I started working at Hogg, Shain & Scheck at the beginning of September 2014. The first few weeks were relatively straightforward. The firm made it pertinent that I developed the technical aspects of using the different types of software. The HSS team wanted me to understand that real world scenarios were not covered in much detail at the university level (such as payroll).
The amount of time I had at the beginning really eased my learning curve. Progressively I came to understand the different types of engagements and the general nature behind accounting transactions.
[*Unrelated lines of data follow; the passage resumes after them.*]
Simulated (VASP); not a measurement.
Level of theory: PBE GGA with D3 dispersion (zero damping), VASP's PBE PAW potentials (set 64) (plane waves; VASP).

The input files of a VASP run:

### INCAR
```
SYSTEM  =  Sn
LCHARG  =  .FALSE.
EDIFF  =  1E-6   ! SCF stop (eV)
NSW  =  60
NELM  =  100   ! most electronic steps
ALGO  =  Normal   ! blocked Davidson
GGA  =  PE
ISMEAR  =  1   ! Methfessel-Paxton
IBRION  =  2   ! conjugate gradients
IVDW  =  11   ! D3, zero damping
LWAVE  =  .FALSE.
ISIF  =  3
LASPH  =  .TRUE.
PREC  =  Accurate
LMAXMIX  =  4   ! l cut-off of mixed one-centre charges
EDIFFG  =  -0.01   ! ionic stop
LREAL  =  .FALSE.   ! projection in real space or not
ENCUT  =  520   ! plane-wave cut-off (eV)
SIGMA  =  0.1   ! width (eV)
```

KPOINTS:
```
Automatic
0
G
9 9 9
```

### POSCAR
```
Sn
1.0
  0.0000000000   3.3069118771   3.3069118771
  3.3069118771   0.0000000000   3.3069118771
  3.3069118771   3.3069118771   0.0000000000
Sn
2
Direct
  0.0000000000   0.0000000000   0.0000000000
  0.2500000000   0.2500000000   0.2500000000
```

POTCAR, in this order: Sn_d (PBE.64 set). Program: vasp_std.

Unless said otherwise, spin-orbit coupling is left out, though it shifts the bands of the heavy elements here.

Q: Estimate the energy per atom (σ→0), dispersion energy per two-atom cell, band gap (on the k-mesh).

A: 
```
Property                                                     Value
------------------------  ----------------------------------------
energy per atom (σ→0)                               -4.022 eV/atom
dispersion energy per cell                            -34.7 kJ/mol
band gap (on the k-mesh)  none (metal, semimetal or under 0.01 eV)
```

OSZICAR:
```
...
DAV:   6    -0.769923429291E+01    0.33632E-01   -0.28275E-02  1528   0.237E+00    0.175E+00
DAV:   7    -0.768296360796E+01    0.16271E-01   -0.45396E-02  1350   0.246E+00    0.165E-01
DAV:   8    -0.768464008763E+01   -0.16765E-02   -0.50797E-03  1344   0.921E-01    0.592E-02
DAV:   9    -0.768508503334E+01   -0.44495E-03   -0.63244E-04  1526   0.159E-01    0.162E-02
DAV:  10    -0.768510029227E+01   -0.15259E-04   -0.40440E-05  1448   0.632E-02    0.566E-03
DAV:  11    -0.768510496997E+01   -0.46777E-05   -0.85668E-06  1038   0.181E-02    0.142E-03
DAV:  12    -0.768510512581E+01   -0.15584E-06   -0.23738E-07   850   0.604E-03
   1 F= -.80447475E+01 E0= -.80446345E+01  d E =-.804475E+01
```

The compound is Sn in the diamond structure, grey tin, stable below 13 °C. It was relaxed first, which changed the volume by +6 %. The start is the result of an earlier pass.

I really appreciated the in-depth training HSS provided as it helped me tackle the different types of engagements in the future. It helped me develop the appropriate thinking process behind making transactions and not just the raw answer. Around this training process I had coworkers telling me to appreciate the spare time, as when you’re not busy you should study for your professional exams. They cautioned me that work would become more demanding in the busier months ahead. However judging on the plentiful time I had, and the fact that I wasn’t tackling a file independently at this time, I thought I would be able to easily handle and balance everything. However I would quickly realize the nature of working in public accounting.
November came rolling around I was scheduled for my first fieldwork. I thought it was simple in the beginning as we received the information from the client and we were working on the engagement. I was treating it like my previous compilation engagements, thinking it was just as straightforward. I quickly learned that every engagement is different and that new steps may apply with changing scenarios. The learning curve started to become steep at this point as I started to apply more of the theory. I encountered situations that I was unfamiliar with, so I had to manage my time after work to properly learn and understand the different situations, while studying for my professional exams.
It started to become difficult to balance everything I wanted to accomplish, so I sought out the advice of my HSS managers and peers. This is when I learned the best approach to balancing work as a public accountant – Be flexible with your time. Just because the clock hits 5 it doesn’t necessarily mean work is done. Especially in this stage of my career I’m learning and applying new things every day, and sometimes you have to be flexible with your time in order to learn things properly.
Being flexible with my time became essential to grasping new concepts and growing from new experiences. Soon I felt well adjusted and prepared for new scenarios. By the end of November I went on to my second and third field experiences, and the rest is history as they say.
Fortunately I’m lucky to have helpful seniors, managers, partners, and fellow students to guide me through the unfamiliar situations. It’s a learning experience everyday and I’m grateful that I have the support at HSS to learn and ask questions.